Reasonable and suitable alternative accommodation definitions

Definitions of 'reasonable' and 'suitable alternative accommodation' when considering whether a possession order can be made against a secure tenant.

This content applies to England

Definition of reasonable

'Reasonable' means having regard to both the interests of the parties concerned and the public's interests. 

A number of factors can be taken into account, such as: 

  • the reason for and the seriousness of the breach

  • whether the tenant has had an opportunity to remedy the breach

  • whether the breach has been remedied

  • the effect of the tenant's conduct on others

  • consequences of eviction for the tenant and their family

  • whether any further breaches have occurred in the run up to the haring or trial

Local authority and other social landlords should follow the steps outlined in the Pre-Action Protocol for Possession Claims by Social Landlords before pursuing possession proceedings for rent arrears or on a mandatory ground.

Where a tenant suffers from a disability and that disability is related to the grounds for possession, the taking of possession proceedings and any eviction which potentially results may amount to discrimination under the Equality Act 2010. That may form part of a defence or a counterclaim in possession proceedings.[1]

The Department for Communities and Local Government makes it clear in its guidance that an application for possession should be a last resort for a social landlord.[2] The court can consider issues such as homelessness and mental health but, where the outcome of a homelessness application is not clear-cut, it is wrong for the court to try to pre-empt the council's decision when considering whether it is reasonable to grant possession.[3]

Definition of suitable alternative accommodation

'Suitable alternative accommodation' must give comparable security of tenure as that already enjoyed, such as a secure, protected or assured tenancy. In allocating a property, the landlord must have regard to the household's needs, this could include location of workplace and support networks. Some needs are more important than others.

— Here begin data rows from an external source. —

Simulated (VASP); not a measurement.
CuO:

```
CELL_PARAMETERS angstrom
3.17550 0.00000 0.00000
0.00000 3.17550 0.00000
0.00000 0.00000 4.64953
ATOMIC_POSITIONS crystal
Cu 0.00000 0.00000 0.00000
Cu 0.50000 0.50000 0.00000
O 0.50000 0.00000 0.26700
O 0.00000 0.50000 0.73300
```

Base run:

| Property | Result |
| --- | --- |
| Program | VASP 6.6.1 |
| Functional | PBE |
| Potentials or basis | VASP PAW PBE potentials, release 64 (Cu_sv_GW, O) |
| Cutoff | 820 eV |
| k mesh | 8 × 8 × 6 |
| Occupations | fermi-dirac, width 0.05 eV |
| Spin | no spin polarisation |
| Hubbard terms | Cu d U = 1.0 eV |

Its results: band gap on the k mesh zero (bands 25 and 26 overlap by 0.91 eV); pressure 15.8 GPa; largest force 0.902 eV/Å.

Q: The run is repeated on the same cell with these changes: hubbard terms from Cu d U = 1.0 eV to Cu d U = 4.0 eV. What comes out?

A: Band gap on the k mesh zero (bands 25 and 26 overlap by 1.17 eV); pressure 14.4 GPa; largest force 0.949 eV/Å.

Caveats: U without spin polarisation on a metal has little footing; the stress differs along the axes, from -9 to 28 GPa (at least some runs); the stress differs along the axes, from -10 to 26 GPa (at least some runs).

In one case, a tenant refused an offer of alternative accommodation as the property did not have a garden. A possession order was made. The judge felt that the alternative property was suitable because the use of a garden was only one of the tenant's needs and was not as important as others. The tenant's appeal to the Court of Appeal failed. The court confirmed that the garden was a relevant matter but would not interfere with the way the judge had exercised his discretion.[4]

There is no requirement that an offer of suitable alternative accommodation has to be made before the date of the possession hearing, nor that suitability has to be determined by reference to a particular property.[5]

Last updated: 22 March 2021


  • [1]

    Manchester CC v Romano [2004] EWCA Civ 834; Liverpool CC v Slavin [2005] Legal Action, July.

  • [2]

    ODPM, Improving the effectiveness of rent arrears management, June 2005.

  • [3]

    Lewisham LBC v Adeyimi (2000) 32 HLR 414, CA.

  • [4]

    Enfield LBC v French (1985) 17 HLR 211, CA.

  • [5]

    Holt v Reading BC [2013] EWCA Civ 641.